Godfreys has warned that it will likely breach one of its lending covenants by the end of the financial year and has warned that it will only be able to make the lower end of its earnings guidance for full-year 18 as its trading woes continue.
On Monday the vacuum cleaner specialist said that a leverage ratio covenant related to its facility with 1918 finance, a lender associated with 99-year-old major shareholder John Johnstone, who recently made a bid to purchase the business, was at risk of being breached.
A continuation in deteriorating trading conditions will likely leave the business having to employ a waiver on the covenant that was granted by the lender in February.
Godfreys said that while “good progress” had been made on new chief executive Jason Gowie’s five-point turnaround plan for the business since February, trading remained “subdued”.

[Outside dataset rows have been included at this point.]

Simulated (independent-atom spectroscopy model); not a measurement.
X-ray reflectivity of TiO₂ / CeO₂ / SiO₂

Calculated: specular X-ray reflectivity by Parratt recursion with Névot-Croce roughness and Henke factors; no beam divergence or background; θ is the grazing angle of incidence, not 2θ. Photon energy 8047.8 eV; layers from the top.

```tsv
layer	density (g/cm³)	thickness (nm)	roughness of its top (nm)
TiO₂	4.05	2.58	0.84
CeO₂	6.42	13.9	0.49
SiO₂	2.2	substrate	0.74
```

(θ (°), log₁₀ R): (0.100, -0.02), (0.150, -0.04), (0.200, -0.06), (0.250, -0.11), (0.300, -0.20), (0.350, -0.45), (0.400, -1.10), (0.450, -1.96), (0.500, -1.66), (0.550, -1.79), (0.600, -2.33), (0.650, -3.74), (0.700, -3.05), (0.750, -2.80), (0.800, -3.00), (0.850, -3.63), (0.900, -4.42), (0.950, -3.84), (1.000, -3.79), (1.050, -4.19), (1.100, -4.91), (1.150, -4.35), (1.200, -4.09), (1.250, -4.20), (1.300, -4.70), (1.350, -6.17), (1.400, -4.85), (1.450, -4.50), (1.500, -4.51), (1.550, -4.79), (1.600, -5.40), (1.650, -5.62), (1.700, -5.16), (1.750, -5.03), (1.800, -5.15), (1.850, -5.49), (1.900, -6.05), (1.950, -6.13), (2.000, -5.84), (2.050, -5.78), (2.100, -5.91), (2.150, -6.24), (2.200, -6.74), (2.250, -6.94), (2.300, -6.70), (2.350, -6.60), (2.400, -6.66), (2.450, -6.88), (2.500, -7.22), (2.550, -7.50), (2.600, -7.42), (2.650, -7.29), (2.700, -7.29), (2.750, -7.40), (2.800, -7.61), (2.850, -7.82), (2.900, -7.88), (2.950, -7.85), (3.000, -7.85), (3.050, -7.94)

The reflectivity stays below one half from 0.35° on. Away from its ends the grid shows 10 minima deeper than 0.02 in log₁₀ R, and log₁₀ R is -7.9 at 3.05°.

“Trading conditions remain subdued resulting in underlying EBITDA, prior to any restructuring and one-off costs, now expected to be around the lower end of the $5-6 million range previously advised and net debt higher than previously forecast,” the company said.
1918 finance has advised the vacuum retailer that it will not vary any of the covenants in its facility agreement, nor will it grant any further waivers.
Godfreys is still confident it will be able to satisfy its lending covenant requirements at the covenant testing date after 29 June, slated for 28 December.
The disclosure comes as Johnstone prepares to take a 32 cent per share offer to Godfreys shareholders to buy out their stake and take the business private for restructuring.
Godfreys current board has not made a recommendation either way on the bid yet but has brought on independent advisers to prepare a report on the bid.